Fenza Sobotka 1912
Full-length portrait sitting in left profile view. The sitter is sitting upright in a golden, throne-like antique Empire armchair with a single armrest on which her right hand is resting, playfully holding a long pearl necklace with her left hand. She wears a floor-length white shiny silk dress, with a purple-colored chiffon over it that reaches down over the armchair to the floor. Her brown hair is pinned up, and held in place by a black hairband trimmed in gold. The living room interior is represented by a brown parquet floor, a white wall and a tapestry curtain reaching to the floor, and a three-burner brass wall chandelier.
Oil on canvas, ca. 200 x 150 cm.
Signature: John Quincy Ɑdams
Unknown whereabouts and ownership.
Illustration: Westermanns Monatshefte 9-11 1913, p. 95
Fenza Sobotka, née Cederbergh?, no further biographical data known.
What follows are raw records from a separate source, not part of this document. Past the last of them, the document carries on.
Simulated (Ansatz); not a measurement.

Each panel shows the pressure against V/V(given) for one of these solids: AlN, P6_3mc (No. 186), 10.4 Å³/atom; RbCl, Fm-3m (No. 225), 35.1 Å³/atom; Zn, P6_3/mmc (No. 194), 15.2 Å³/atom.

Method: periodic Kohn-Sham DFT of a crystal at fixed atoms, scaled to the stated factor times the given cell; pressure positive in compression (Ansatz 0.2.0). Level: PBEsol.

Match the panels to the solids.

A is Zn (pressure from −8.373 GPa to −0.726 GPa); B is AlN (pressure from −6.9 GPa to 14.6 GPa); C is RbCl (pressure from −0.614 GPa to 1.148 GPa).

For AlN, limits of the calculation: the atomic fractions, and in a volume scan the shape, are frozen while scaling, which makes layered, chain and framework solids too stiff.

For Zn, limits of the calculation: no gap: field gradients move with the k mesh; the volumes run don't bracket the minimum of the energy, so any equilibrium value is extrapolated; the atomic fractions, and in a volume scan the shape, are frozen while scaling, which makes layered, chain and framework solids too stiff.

The portrait, in the antique Empire style, depicts Fenza Sobotka, Adams' short-time sister-in-law. It was probably painted on the occasion of Fenza's marriage to Hanns (Hans) Sobotka (1877-1947), Adams' brother-in-law. The date of the wedding is unknown, but can be narrowed down to the period at the end of 1910 (2.11.1910 Hanns Sobotka's resignation from the Jewish faith, an act that preceded marriage in the case of his siblings like Alice Hauser) and the outbreak of war in 1914. (Valentin Sobotka reports in his memoirs Ways and Issues Retraced 1980, p.79, at the time of the outbreak of war: "Hanns' first marriage had recently ended in divorce."). It is possible that the portrait was created as early as 1911, which narrows down the short Fenza-Hanns Sobotka marriage to 1911/12 to 1913/14. After 1912 the traces of Fenza Sobotka disappear. Only in a newspaper photo from 1923 she is mentioned once (Wiener Salonblatt February 24, 1923 p.7, there identified as "Fenza Sobotka, née Cederbergh from Sweden"). Unclear sources also report stays in the USA, to where Fenza may have emigrated. Her life remains enigmatic and undocumented. The portrait remained with Adams (it is still documented in a studio photograph from about 1914), who published it widely (including as an art postcard), although the colors of these reproductions are nevertheless quite different (the chiffon appears alternatively as purple or also as bluish, the general hue of the image light to dark muted). It is likely that the painting was also in Adams' estate, but none of the existing sources (Künstlerhausarchiv, estate of Countess Walderdorff, research archive on the 1986 Adams exhibition) contain any reference to the portrait, which is therefore likely lost. If it still exists, the owner(s) are kindly asked to contact the catalog editor.
1912 Künstlerhaus Wien #357 (EL 57 1912/13 #1388, referred to as Portrait Frau F Sobotka), identified in the press as Portrait Fenza Sobotka (Wiener Sonn- und Montagszeitung 1 April 1912, p.11 and reviewed there rather critically).
APH, Werksverzeichnis JQA 1995, S. 107, Kat.#75 Abb.#54.
Unknown private collection.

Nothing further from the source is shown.